Published originally in Jakamo Official Blog on 19 February 2015

On my last posting, I took the liberty to define Supply Chain Collaboration (SCC) as a method to utilize the know-how of your partner companies and optimize the resource utilization in your supply chain to increase end customer value.  I am waiting for someone to propose a shorter definition, but until that we’d need to stick with it. It’s time to take a look at some ways and means how to actually utilize the topic of value creation.
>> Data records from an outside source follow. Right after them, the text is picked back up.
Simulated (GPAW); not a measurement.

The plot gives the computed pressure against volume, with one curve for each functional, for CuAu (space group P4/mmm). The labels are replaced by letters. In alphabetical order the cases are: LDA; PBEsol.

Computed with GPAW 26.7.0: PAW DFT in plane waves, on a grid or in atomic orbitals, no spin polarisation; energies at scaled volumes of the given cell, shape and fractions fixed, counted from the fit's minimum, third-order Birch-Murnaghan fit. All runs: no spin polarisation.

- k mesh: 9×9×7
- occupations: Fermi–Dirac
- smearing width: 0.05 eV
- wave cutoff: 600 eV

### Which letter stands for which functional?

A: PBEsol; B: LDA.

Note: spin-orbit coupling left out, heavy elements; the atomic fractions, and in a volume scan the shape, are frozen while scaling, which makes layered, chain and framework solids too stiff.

Below the table introduces some headlines from strategic SCM levers. On the left-hand side, there’s the price/cost reduction part, where you squeeze the margins, use your power, force your supplier to reduce its prices, or you change to new suppliers and start managing the spend. This is not where supply chain collaboration is needed. When you move further on to the right-hand side, the more difficult it gets and more collaboration is needed. This is also where you need to have the prerequisites, which I introduced in my last blog posting, in place and where communication and information sharing is the key.

 

Take DFMA as an example. You need to put some basic requirements to use:

  1. Cross-functional teams (include members from various companies, disciplines and roles)
  2. Concurrent product realization (working on several different product or process elements simultaneously)
  3. Incremental information sharing (all information in all stages need to be shared within the team)
  4. Integrated project management (PM is the god. Responsibility is not abdicated once one element is finished)

It’s a complex, hard to manage – kind of activity. How to then make value creation into a success?

McKinsey & Company introduces 6 steps to successful supply chain collaborations:

  1. Collaborate in areas where you have a solid footing
  2. Turn win-lose situations into win-win opportunities with the right benefit-sharing models
  3. Select partners based on capability and strategic alignment, not just size
  4. Invest in the right infrastructure and people
  5. Jointly manage performance and measure impact
  6. Collaborate for the long term

I would highlight and argue that to accomplish this, the outmost critical key to success and value creation is information. To have it. To manage it. To build on top of it. To share it. This is where collaboration is needed and this is where modern information sharing is required.

What would You prefer? Reduce or create? Cost or Value Creation?